Yoshio Machida
Hypernatural #3
Baskaru
Yoshio Machida’s Hypernatural #3 is the last act in a trilogy of “electroacoustic collages.” I haven’t had an opportunity to check out the first two installments in this decade-spanning series, but this release at least lives up to its name.
Machida’s inspiration this time around is oblivion, the idea that destruction and creation share the same defining lines. Oblivion as a theme conjures up images of noisy, post-industrial keyboard erosion, but Machida’s sound is surprisingly more delicate and playful. He uses the sounds of the natural world and subtly tweaks them to mimic electronics and vice versa.
There’s much more attention paid to mechanical tones like soft percolations, subway track clacking, and the chaotic and haphazard radio tuner search through white noise on early tracks like “Oceans of Memory” than there is on later tracks. Even on these numbers, though, Machida’s instruments take sounds of the modern world and spit them back out as gnarled versions of city life.

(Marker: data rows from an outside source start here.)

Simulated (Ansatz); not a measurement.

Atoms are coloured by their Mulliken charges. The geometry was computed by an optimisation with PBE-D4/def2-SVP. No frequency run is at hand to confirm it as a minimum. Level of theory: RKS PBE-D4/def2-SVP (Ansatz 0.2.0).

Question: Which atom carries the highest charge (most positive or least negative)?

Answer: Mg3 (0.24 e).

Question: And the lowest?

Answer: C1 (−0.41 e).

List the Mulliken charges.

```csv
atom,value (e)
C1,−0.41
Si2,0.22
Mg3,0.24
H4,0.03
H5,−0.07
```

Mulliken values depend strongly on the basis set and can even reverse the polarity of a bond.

The disc’s two best tracks come toward the end. “Scene 27: Symphony” begins with field recordings of waves crashing on the shore and flows slowly into limpid pools of rippling synths, broken up with glitchy electronic waves. The closer “Hypernatural” sutures a never-ending cello drone with the morning calls of birds. It’s a very organic scene, until Machida masks the avian chatter with varying levels of metallic treatments. The transformation is almost akin to circuit-bending improvisation. Instead of signaling the coming of more ominous, cloudy drones, the focus softens and quiets down in a six-minute fade out. All told, this album might be the most idyllic ode to oblivion ever committed to tape.